Saturday, June 29, 2013

Citi Bike is failing at physics

It seems that New York City needs to take some remedial STEM – the promotional materials for NYC BikeShare have an elementary physics mistake.

Their marketing materials state:
[the bike] has a low center of gravity for a more stable ride.
It turns out that a moving bicycle, is actually less stable when the center of gravity is low. Much like a balancing a pencil (low CG) is harder than balancing a broomstick (high CG). This phenomenon is explained well in this article about robot bicycles.
I emailed citi bike to complain and they responded with this:
I'm fairly certain that the engineers involved in constructing these bikes have looked at the pros and cons of both high and low centers of gravity, and found this to be the best option for the widest range of people.
I cannot argue with this. I've ridden these things in Boston and in Washington DC and they are indeed very stable; nicely done engineers! The stability has absolutely nothing to do with a "low center of gravity." In fact the stability to ride might actually be due to a high center of gravity for bike+person compared to more aggressive bike frames.
The next thing citibike said was:
Besides, almost anything with a lower center of gravity is going to be more stable based on simple physical laws.
Correct and irreverent again. Objects siting motionless on the ground will be more stable with a low center of gravity. But bikes mid "ride" are more like an inverted pendulum than a stable object. Here are some suggestions for a new description.
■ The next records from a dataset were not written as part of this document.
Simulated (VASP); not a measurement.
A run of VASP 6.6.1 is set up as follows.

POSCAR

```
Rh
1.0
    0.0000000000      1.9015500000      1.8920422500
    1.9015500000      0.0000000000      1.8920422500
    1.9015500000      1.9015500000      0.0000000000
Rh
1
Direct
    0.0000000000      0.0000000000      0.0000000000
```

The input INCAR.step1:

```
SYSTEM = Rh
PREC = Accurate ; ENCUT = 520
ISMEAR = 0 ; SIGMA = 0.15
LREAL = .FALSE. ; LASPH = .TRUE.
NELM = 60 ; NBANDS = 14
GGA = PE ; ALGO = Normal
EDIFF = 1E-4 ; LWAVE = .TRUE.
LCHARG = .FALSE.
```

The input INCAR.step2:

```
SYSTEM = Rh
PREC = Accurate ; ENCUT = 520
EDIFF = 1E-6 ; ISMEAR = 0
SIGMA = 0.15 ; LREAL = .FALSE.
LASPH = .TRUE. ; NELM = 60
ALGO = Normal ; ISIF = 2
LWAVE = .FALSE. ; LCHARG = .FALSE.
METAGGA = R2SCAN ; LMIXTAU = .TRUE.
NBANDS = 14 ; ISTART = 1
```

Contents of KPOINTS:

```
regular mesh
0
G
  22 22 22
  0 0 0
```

I wouldn't normally be so fast to recommend remedial classes ... but just last march NYC made a subway poster which mathematically embarrassing at best. Also, several years ago Eli previously discussed the state of science education in NYC which left much to be desired.

I'll end this post with a snobby message from Boston: get it together New York!

Thursday, June 27, 2013

Cell phone tower camouflage

The ridiculousness of cell phone tower camouflage is well known. See, for example, Keeping Up With The Parental Units or this excellent gallery. Today, I noticed a different sort of camouflage:
They tried painting the cell phone antenna to look like the brick behind it:
At the end of the day, this still looks ridiculous. At a certain point they should just embrace the antennas as is, and stop trying to hide it.

Sunday, June 23, 2013

Getting around Boston by bicycle is fastest

When I used to live on the (B) line in Boston - I would bicycle past two or more (T)rolley cars on my way to BU. It seemed faster to bike anywhere than to take the public transportation option. To find out which one is really faster - I collected some data from Google maps. After my fellow blogging brother (Eli) challenged me - I ended up comparing cycling to public transportation times for travel to anywhere in Boston and starting at any time of day. The video above is the result.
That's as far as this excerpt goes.